* Re: [E1000-devel] Sporadic packet loss observed with newer in-kernel drivers (5.2.15-k)
[not found] ` <9B4A1B1917080E46B64F07F2989DADD65347CC59@ORSMSX114.amr.corp.intel.com>
@ 2015-03-02 8:28 ` Daniel J Blueman
2015-03-02 22:49 ` Hisashi T Fujinaka
0 siblings, 1 reply; 2+ messages in thread
From: Daniel J Blueman @ 2015-03-02 8:28 UTC (permalink / raw)
To: Fujinaka, Todd
Cc: Steffen Persvold, e1000-devel@lists.sourceforge.net, netdev
Hi Todd,
Following up on this, since the packet loss doesn't occur when using the
out-of-tree driver but does when using the mainline driver, it's more
plausible that there's a driver behavioural difference causing this.
After instrumenting MDI activity, a bunch of differences come from
force_speed_duplex() being called when the hardware is first
initialised, wherein hw->mac.autoneg is 0 only with the mainline driver
along this path:
igb_setup_copper_link+0x2a5/0x2c0
igb_copper_link_setup_igp+0xb7/0x210
igb_setup_copper_link_82575+0xd4/0x180
igb_setup_link+0x36/0x1c0
igb_init_hw_82575+0xba/0x330
igb_reset+0x15f/0x5e0
igb_sriov_reinit+0x88/0xc0
igb_pci_enable_sriov+0x115/0x200
igb_probe+0x4ae/0x11a0
local_pci_probe+0x40/0xa0
The same 6 setup_copper_link() calls occur (three per on-board adapter)
in the out-of-tree driver, however hw->mac.autoneg is always set; this
also fits with our findings that triggering autoneg prevent the packet loss.
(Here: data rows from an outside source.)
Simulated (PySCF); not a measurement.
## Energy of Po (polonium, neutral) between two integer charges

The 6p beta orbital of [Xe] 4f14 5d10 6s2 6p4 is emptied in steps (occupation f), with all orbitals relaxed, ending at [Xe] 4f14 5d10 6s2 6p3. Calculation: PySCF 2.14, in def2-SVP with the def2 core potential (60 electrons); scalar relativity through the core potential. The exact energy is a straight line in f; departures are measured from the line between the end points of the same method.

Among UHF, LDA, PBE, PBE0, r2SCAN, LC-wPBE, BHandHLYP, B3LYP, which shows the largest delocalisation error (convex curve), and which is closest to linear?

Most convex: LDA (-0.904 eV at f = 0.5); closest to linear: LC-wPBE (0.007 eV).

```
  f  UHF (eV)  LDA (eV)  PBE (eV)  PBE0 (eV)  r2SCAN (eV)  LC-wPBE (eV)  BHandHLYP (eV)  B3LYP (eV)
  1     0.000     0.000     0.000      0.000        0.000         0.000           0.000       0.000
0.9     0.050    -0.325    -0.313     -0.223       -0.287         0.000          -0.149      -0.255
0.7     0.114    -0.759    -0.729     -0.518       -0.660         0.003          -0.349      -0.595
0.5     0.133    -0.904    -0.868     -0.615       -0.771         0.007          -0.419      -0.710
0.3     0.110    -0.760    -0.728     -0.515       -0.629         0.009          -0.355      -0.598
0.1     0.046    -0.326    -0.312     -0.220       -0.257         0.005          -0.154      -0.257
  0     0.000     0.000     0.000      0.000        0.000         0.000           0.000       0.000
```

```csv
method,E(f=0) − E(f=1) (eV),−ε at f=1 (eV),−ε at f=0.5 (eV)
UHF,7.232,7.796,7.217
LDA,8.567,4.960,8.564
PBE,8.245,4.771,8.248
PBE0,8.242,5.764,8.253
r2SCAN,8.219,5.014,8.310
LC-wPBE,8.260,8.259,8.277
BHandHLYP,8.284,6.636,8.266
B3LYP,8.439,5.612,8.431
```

What's the expectation with value of hw->mac.autoneg?
Many thanks!
Daniel
On 30/12/2014 00:41, Fujinaka, Todd wrote:
> This could be a BIOS issue as well. If you can't track this down to a specific software bug, you'll have to file the issue with Supermicro and they'll contact us if they need our help.
>
> Todd Fujinaka
> Software Application Engineer
> Networking Division (ND)
> Intel Corporation
> todd.fujinaka@intel.com
> (503) 712-4565
>
> -----Original Message-----
> From: Steffen Persvold [mailto:sp@numascale.com]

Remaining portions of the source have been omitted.